Item 1.01. Entry into a Material Definitive Agreement.

On January 27, 2020, Navient Corporation (the "Company") completed a public offering of $700,000,000 aggregate principal amount of its 5.00% Senior Notes due 2027 (the "Notes").

The offering of the Notes was made pursuant to the Company's shelf registration statement on Form S-3 (Registration No. 333-218415) filed with the Securities and Exchange Commission (the "SEC") on June 1, 2017, including a related prospectus and prospectus supplement filed with the SEC on June 1, 2017 and January 23, 2020, respectively.

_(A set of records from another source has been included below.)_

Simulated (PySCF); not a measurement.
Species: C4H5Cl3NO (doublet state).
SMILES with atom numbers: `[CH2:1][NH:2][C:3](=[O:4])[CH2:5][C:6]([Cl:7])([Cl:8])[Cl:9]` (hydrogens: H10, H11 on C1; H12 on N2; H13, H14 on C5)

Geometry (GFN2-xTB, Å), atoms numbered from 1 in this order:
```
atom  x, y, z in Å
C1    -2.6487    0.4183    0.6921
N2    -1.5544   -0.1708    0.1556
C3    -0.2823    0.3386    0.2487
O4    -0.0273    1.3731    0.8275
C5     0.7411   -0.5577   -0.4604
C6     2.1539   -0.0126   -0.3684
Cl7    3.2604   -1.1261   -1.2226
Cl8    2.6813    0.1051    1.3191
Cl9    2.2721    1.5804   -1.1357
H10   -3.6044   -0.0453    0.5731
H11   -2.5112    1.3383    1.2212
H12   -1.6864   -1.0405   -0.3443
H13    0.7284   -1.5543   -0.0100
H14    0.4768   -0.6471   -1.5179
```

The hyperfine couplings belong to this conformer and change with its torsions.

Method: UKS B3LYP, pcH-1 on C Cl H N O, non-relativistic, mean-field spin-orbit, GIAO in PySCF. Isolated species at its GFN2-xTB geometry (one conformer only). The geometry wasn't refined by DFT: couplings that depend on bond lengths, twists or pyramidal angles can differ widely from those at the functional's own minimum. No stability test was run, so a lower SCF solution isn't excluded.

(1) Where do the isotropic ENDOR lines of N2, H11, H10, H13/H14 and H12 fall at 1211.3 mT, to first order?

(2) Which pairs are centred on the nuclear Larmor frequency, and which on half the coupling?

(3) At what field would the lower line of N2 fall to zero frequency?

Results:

In connection with the offering of the Notes, the Company entered into an Underwriting Agreement, dated January 23, 2020 (the "Underwriting Agreement"), among the Company and RBC Capital Markets, LLC, BofA Securities, Inc. and J.P. Morgan Securities LLC, as representatives of the underwriters named therein (together, the "Underwriters"). Pursuant to the Underwriting Agreement, the Company agreed to sell the Notes to the Underwriters, and the Underwriters agreed to purchase the Notes for resale to the public. The Underwriting Agreement includes customary representations, warranties and covenants by the Company. It also provides for customary indemnification by each of the Company and the Underwriters against certain liabilities and customary contribution provisions in respect of those liabilities.

The Notes were issued under the base indenture, dated as of July 18, 2014 (the "Base Indenture"), between the Company and The Bank of New York Mellon, as trustee, as amended by an eleventh supplemental indenture, dated as of January 27, 2020 (the "Eleventh Supplemental Indenture," and together with the Base Indenture, the "Indenture").

The Underwriting Agreement, the Indenture and the form of global note for the offering are filed as exhibits to this Form 8-K and are incorporated herein by reference.

Item 2.03. Creation of a Direct Financial Obligation or an Obligation under an


           Off-Balance Sheet Arrangement of a Registrant.


The information related to the Indenture in Item 1.01 of this Form 8-K is hereby incorporated by reference into this Item 2.03.

Item 9.01(d). Financial Statements and Exhibits.

In reviewing the agreements included as exhibits to this report, please remember they are included to provide you with information regarding their terms and are not intended to provide any other factual or disclosure information about the Company or the other parties to the agreements. The agreements contain representations and warranties by each of the parties to the applicable agreement. These representations and warranties have been made solely for the benefit of the other parties to the applicable agreement and:



     •  should not in all instances be treated as categorical statements of fact,
        but rather as a way of allocating the risk to one of the parties if those
        statements prove to be inaccurate;


     •  may have been qualified by disclosures that were made to the other party
        in connection with the negotiation of the applicable agreement, which
        disclosures are not necessarily reflected in the agreement;


     •  may apply standards of materiality in a way that is different from what
        may be viewed as material to you or other investors; and


     •  were made only as of the date of the applicable agreement or such other
        date or dates as may be specified in the agreement and are subject to more
        recent developments.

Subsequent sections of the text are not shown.